W3C home > Mailing lists > Public > public-audio@w3.org > January to March 2012

Re: speech speed up/down (Was: Building UC1 (Video Chat) from the WebRTC use case)

From: Thierry MICHEL <tmichel@w3.org>
Date: Tue, 17 Jan 2012 10:22:52 +0100
Message-ID: <4F153DEC.3030200@w3.org>
To: Olivier Thereaux <olivier.thereaux@bbc.co.uk>
CC: public-audio@w3.org
Olivier,


Here is a first draft for UC9 about Audio Deceleration/ Acceleration.
I have drafted 4 different relevant scenarios, we may pick a few of those.

Thoughts ?


Thierry



UC-9-a : Audio Deceleration.

A user is listening to the web-cast of an audio interview available from 
the web-page of a radio broadcasting streaming service.
The interview is broad casted in Spanish, unfortunately not the native 
language of the user.
Therefore the user would like to listen to the audio web-cast at a 
slower speed (time stretching), allowing a better understanding of the 
dialogs of the conversation in this language for which he is not fluent.
The user would like listen to the audio broadcast, without any pitch 
distortion of the voices.

The web-page presents a graphic visualization of the speed of the audio 
conversation.
The web-page also associates an interface provided by the web-page 
developer allowing the user to
to change the speed, and may allow to tweak other settings like the tone 
and timbre to his taste.

This would be valuable accessibility features for audio listeners who 
want to allow more time to better understand web-cast as well as audio 
books.

------------------------------

UC-9-b : Audio Acceleration.

A user is  subscribed to a podcast, and has downloaded an audio book on 
his device.
The audio files are stored locally on the user's computer or other 
device ready for off line use, giving simple and convenient access to 
episodic content, through a web browser.

The user is sitting in an airplane, for a 2 hours flight. The user opens 
his audio book in his HTML browser a sees that the episode he has 
selected lasts 3 hours.
The user would like to be able to accelerate the speed of the audio 
book, without pitch distortion (i.e., voices not sounding like 
“chipmunks” when accelerated). He would like to set the audition time to 
2 hours in order to finish the audio book before landing.

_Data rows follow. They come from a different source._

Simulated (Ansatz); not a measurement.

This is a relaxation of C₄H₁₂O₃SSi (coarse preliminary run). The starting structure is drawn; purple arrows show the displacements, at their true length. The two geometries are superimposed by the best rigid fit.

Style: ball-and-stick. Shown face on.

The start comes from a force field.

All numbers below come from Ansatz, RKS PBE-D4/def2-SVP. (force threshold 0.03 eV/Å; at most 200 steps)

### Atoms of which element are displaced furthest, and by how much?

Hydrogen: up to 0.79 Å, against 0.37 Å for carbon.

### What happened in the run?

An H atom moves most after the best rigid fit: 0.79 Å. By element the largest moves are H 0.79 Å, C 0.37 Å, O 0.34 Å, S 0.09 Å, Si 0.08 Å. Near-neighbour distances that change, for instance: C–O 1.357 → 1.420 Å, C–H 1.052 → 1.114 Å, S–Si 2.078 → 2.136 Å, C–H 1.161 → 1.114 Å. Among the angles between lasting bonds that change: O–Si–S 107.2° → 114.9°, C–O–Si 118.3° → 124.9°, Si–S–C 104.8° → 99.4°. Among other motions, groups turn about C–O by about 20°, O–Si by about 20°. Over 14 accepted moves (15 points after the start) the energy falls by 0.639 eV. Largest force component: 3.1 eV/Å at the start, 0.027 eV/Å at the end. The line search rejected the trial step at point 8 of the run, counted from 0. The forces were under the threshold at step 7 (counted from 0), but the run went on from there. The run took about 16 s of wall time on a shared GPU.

The web-page presents a graphic visualization of the speed, the total 
duration of the audio on a time line at the corresponding speed.
The web-page also associates an audio speed changer interface provided 
by the web-page developer allowing the user  to change the tempo of the 
speech and speed up audio files without changing the pitch. This lets 
the user drastically speed up speeches without a "chipmunk" effect.

Another interface allows the user to set the duration of the audio, 
regarding its initial duration at normal speed, therefore changing its 
speed with pitch lock.
The user may also tweak other settings like the tone and timbre to his 
taste.

This would be valuable features for book listeners who want to save time 
by accelerating audio books as well as podcasts.

-----------

UC-9-c : Audio Deceleration/Acceleration.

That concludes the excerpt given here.